Rep. Nancy Pelosi, in line to become speaker of the House, stepped into a postelection power struggle among fellow Democrats on Sunday with a letter of support for Rep. Jack Murtha in the race to pick a majority leader.
"Your presence in the leadership of our party would add a knowledgeable and respected voice to our Democratic team," Pelosi, D-Calif., wrote Murtha. The Pennsylvania lawmaker is widely viewed as an underdog in a two-man race with Maryland Rep. Steny Hoyer in this week's leadership elections.
Murtha issued a statement saying, "I am deeply gratified to receive the support of Speaker Pelosi, a tireless advocate for change and a true leader for our party and our country."
Hoyer has been second-ranking in the Democratic leadership behind Pelosi the past four years. He issued a statement saying he was confident he would win the race.
"Nancy told me some time ago that she would personally support Jack. I respect her decision as the two are very close," Hoyer's statement said.
Pelosi and Hoyer have long been rivals within the party caucus, while she and Murtha are allies of long standing.
Murtha, a former Marine who is respected for his knowledge of defense issues, gained national attention last year when he said U.S. troops should be withdrawn from Iraq.
Murtha announced last fall he intended to run for majority leader if Democrats won control of the House, a pre-election jab at Hoyer at a time the Marylander was pledging support for Pelosi.
Both Hoyer and Murtha traveled on behalf of Democratic candidates during the campaign. Hoyer's office said he visited 82 congressional districts and raised or contributed $8.2 million to the party's candidates in the months leading to the elections. No comparable figures were immediately available for Murtha's efforts.
Since the election, Hoyer has released letters of support in the leadership race from senior Democrats as well as from more than half of the incoming lawmakers who won their seats last week.

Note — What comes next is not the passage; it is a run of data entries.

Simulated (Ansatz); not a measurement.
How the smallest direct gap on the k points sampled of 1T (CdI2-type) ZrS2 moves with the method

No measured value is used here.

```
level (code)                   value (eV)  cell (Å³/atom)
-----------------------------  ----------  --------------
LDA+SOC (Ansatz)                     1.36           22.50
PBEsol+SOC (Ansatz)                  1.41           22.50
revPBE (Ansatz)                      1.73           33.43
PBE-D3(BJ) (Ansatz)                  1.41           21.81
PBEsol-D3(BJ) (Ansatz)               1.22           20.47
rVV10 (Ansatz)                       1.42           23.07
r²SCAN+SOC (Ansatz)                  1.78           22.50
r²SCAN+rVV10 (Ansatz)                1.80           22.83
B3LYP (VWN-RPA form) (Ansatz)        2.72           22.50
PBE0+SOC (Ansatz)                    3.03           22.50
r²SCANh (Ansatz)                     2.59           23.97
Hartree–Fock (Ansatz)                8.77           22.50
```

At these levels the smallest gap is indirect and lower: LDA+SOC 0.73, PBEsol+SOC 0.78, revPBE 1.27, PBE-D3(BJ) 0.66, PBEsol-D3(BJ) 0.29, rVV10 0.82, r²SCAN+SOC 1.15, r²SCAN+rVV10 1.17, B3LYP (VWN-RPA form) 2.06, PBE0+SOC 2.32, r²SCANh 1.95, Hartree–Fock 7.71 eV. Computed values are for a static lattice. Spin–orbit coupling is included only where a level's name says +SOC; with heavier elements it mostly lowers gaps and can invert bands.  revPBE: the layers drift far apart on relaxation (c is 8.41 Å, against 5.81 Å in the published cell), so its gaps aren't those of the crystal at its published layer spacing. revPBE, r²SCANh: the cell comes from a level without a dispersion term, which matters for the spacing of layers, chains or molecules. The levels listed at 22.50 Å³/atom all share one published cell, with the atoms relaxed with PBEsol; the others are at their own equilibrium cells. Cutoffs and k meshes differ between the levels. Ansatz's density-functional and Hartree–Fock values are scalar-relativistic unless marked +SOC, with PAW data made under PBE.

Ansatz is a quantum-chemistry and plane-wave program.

In her letter, Pelosi began by noting that Murtha had requested her support. Noting his opposition to the war, she added, "Your leadership gave so many Americans, including respected military leaders, the encouragement to voice their own disapproval at a failed policy that weakens our military and makes stability in that region even more difficult to achieve."
One of Hoyer's supporters, Rep.-elect Baron Hill of Indiana, depicted Pelosi's letter as good news for the Maryland lawmaker. Hill said the letter was a statement of personal intent, adding, "She's not asking other members to vote for Murtha."